III—THE FAREWELL TO STRATFORD

Anne Hathaway’s greater burden of years and the likelihood that the poet was forced into marrying her by her friends were not circumstances of happy augury.  Although it is dangerous to read into Shakespeare’s dramatic utterances allusions to his personal experience, the emphasis with which he insists that a woman should take in marriage ‘an elder than herself,’ and that prenuptial intimacy is productive of ‘barren hate, sour-eyed disdain, and discord,’ suggest a personal interpretation. To both these unpromising features was added, in the poet’s case, the absence of a means of livelihood, and his course of life in the years that immediately followed implies that he bore his domestic ties with impatience.  Early in 1585 twins were born to him, a son (Hamnet) and a daughter (Judith); both were baptised on February 2.  All the evidence points to the conclusion, which the fact that he had no more children confirms, that in the later months of the year (1585) he left Stratford, and that, although he was never wholly estranged from his family, he saw little of wife or children for eleven years.  Between the winter of 1585 and the autumn of 1596—an interval which synchronises with his first literary triumphs—there is only one shadowy mention of his name in Stratford records.  In April 1587 there died Edmund Lambert, who held Asbies under the mortgage of 1578, and a few months later Shakespeare’s name, as owner of a contingent interest, was joined to that of his father and mother in a formal assent given to an abortive proposal to confer on Edmund’s son and heir, John Lambert, an absolute title to the estate on condition of his cancelling the mortgage and paying £20.  But the deed does not indicate that Shakespeare personally assisted at the transaction.

Poaching at Charlecote.

Shakespeare’s early literary work proves that while in the country he eagerly studied birds, flowers, and trees, and gained a detailed knowledge of horses and dogs.  All his kinsfolk were farmers, and with them he doubtless as a youth practised many field sports.  Sympathetic references to hawking, hunting, coursing, and angling abound in his early plays and poems.  And his sporting experiences passed at times beyond orthodox limits.  A poaching adventure, according to a credible tradition, was the immediate cause of his long severance from his native place.  ‘He had,’ wrote Rowe in 1709, ‘by a misfortune common enough to young fellows, fallen into ill company, and, among them, some, that made a frequent practice of deer-stealing, engaged him with them more than once in robbing a park that belonged to Sir Thomas Lucy of Charlecote near Stratford.  For this he was prosecuted by that gentleman, as he thought, somewhat too severely; and, in order to revenge that ill-usage, he made a ballad upon him, and though this, probably the first essay of his poetry, be lost, yet it is said to have been so very bitter that it redoubled the prosecution against him to that degree that he was obliged to leave his business and family in Warwickshire and shelter himself in London.’  The independent testimony of Archdeacon Davies, who was vicar of Saperton, Gloucestershire, late in the seventeenth century, is to the effect that Shakespeare ‘was much given to all unluckiness in stealing venison and rabbits, particularly from Sir Thomas Lucy, who had him oft whipt, and sometimes imprisoned, and at last made him fly his native county to his great advancement.’  The law of Shakespeare’s day (5 Eliz. cap. 21) punished deer-stealers with three months’ imprisonment and the payment of thrice the amount of the damage done.
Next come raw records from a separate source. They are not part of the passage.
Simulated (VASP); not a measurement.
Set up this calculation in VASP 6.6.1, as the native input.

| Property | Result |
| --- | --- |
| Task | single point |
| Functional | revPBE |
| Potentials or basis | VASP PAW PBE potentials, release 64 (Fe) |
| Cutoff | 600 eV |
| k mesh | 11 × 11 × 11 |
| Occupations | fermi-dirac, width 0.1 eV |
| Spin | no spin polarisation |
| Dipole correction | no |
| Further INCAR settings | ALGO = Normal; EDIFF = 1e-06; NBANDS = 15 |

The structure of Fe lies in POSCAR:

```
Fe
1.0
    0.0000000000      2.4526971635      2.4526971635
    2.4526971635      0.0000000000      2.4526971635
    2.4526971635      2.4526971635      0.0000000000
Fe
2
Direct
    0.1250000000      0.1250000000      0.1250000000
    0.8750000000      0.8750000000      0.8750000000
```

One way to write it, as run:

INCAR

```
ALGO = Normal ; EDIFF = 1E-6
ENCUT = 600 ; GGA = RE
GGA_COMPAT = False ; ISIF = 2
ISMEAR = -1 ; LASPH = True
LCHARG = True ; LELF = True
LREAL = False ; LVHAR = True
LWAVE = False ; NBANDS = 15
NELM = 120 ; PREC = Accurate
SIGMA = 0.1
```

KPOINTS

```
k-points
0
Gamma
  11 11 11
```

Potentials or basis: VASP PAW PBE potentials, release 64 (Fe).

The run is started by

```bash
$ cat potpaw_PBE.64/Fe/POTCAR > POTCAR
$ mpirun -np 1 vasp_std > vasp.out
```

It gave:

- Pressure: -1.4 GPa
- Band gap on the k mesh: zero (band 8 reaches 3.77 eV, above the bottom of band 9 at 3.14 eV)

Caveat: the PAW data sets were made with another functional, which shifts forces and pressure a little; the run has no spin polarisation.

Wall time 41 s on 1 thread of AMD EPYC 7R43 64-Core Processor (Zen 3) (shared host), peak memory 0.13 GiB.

Unwarranted doubts of the tradition.

The tradition has been challenged on the ground that the Charlecote deer-park was of later date than the sixteenth century.  But Sir Thomas Lucy was an extensive game-preserver, and owned at Charlecote a warren in which a few harts or does doubtless found an occasional home.  Samuel Ireland was informed in 1794 that Shakespeare stole the deer, not from Charlecote, but from Fulbroke Park, a few miles off, and Ireland supplied in his ‘Views on the Warwickshire Avon,’ 1795, an engraving of an old farmhouse in the hamlet of Fulbroke, where he asserted that Shakespeare was temporarily imprisoned after his arrest.  An adjoining hovel was locally known for some years as Shakespeare’s ‘deer-barn,’ but no portion of Fulbroke Park, which included the site of these buildings (now removed), was Lucy’s property in Elizabeth’s reign, and the amended legend, which was solemnly confided to Sir Walter Scott in 1828 by the owner of Charlecote, seems pure invention.

Justice Shallow

The ballad which Shakespeare is reported to have fastened on the park gates of Charlecote does not, as Rowe acknowledged, survive.  No authenticity can be allowed the worthless lines beginning ‘A parliament member, a justice of peace,’ which were represented to be Shakespeare’s on the authority of an old man who lived near Stratford and died in 1703.  But such an incident as the tradition reveals has left a distinct impress on Shakespearean drama.  Justice Shallow is beyond doubt a reminiscence of the owner of Charlecote.  According to Archdeacon Davies of Saperton, Shakespeare’s ‘revenge was so great that’ he caricatured Lucy as ‘Justice Clodpate,’ who was (Davies adds) represented on the stage as ‘a great man,’ and as bearing, in allusion to Lucy’s name, ‘three louses rampant for his arms.’  Justice Shallow, Davies’s ‘Justice Clodpate,’ came to birth in the ‘Second Part of Henry IV’ (1598), and he is represented in the opening scene of the ‘Merry Wives of Windsor’ as having come from Gloucestershire to Windsor to make a Star-Chamber matter of a poaching raid on his estate.  The ‘three luces hauriant argent’ were the arms borne by the Charlecote Lucys, and the dramatist’s prolonged reference in this scene to the ‘dozen white luces’ on Justice Shallow’s ‘old coat’ fully establishes Shallow’s identity with Lucy.

The flight from Stratford.

The poaching episode is best assigned to 1585, but it may be questioned whether Shakespeare, on fleeing from Lucy’s persecution, at once sought an asylum in London.  William Beeston, a seventeenth-century actor, remembered hearing that he had been for a time a country schoolmaster ‘in his younger years,’ and it seems possible that on first leaving Stratford he found some such employment in a neighbouring village.  The suggestion that he joined, at the end of 1585, a band of youths of the district in serving in the Low Countries under the Earl of Leicester, whose castle of Kenilworth was within easy reach of Stratford, is based on an obvious confusion between him and others of his name. The knowledge of a soldier’s life which Shakespeare exhibited in his plays is no greater and no less than that which he displayed of almost all other spheres of human activity, and to assume that he wrote of all or of any from practical experience, unless the evidence be conclusive, is to underrate his intuitive power of realising life under almost every aspect by force of his imagination.